After years of school budget cuts due to the economic downturn, and a decade of No Child Left Behind-inspired education policies, there is a movement afoot in districts across the country to reinvigorate the school day with a rich and engaging curriculum.
Parents, students, and educators have been beating the drum about the narrowed curriculum and are making the case to expand access to arts, music, foreign languages, science, and other core subjects that have been marginalized in schools in recent years. Now candidates to be mayor in the country’s largest school district are weighing in on what arts education would look like under their leadership.

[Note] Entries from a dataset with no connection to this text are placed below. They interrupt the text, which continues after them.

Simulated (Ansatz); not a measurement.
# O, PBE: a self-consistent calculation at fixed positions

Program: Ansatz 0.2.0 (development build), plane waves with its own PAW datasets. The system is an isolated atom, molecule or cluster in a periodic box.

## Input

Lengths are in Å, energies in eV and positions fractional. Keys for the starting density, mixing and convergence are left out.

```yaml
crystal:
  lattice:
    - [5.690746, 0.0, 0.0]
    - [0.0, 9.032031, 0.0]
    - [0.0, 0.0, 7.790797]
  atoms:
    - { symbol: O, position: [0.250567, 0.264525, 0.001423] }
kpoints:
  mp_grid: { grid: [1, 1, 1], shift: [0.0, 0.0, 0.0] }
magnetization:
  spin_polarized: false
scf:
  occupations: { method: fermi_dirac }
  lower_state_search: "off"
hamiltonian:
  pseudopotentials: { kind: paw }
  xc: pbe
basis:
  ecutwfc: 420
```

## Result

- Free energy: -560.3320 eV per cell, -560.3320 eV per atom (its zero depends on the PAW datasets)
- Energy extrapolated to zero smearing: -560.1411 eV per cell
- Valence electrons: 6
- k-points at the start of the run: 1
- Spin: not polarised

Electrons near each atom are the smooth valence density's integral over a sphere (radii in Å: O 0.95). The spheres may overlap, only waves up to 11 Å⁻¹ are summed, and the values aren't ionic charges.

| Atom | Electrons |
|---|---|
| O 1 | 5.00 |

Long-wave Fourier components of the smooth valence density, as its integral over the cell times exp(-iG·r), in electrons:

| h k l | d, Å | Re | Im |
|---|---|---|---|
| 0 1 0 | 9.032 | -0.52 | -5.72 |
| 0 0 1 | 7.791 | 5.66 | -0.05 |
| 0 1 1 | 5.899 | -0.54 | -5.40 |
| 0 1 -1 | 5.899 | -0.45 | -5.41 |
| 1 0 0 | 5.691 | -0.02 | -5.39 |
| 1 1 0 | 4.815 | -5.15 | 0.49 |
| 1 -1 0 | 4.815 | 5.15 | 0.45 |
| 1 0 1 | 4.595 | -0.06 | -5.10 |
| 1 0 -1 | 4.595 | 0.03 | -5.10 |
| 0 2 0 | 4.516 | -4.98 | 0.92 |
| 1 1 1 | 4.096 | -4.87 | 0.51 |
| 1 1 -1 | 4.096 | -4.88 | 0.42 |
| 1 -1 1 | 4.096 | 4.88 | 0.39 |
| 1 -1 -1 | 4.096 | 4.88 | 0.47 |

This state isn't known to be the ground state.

A growing coalition of 40+ arts, education, and child advocacy organizations here in New York City have asked each of the declared 2013 mayoral candidates to share their vision for the arts in education in public schools as part of the New York City Arts in Education Candidate Survey Project. We’ve received some very promising responses from the leading candidates, including:
- Reducing the emphasis on testing and test preparation to make room for the arts
- Putting in place dedicated arts funding at each and every city school
- Expanding the school day as a strategy to broaden the curriculum
- Including the arts in the school accountability system
You can read the candidates’ survey responses here: www.nycartsed.com
This effort draws inspiration from candidate survey projects that have taken place in districts across the country, most notably the California Alliance for Arts Education and Arts for LA surveys of candidates for city council, school district, state superintendent, and other offices.
As civic leaders in big cities such as Los Angeles, Chicago, San Diego and Seattle join together with parents, students, cultural institutions, and industry to advance ambitious plans to expand access to arts education and creative learning, it is critical that we continue to educate and engage candidates running for office to build on the momentum. Candidate surveys can play an important role and have jumpstarted efforts here in New York City.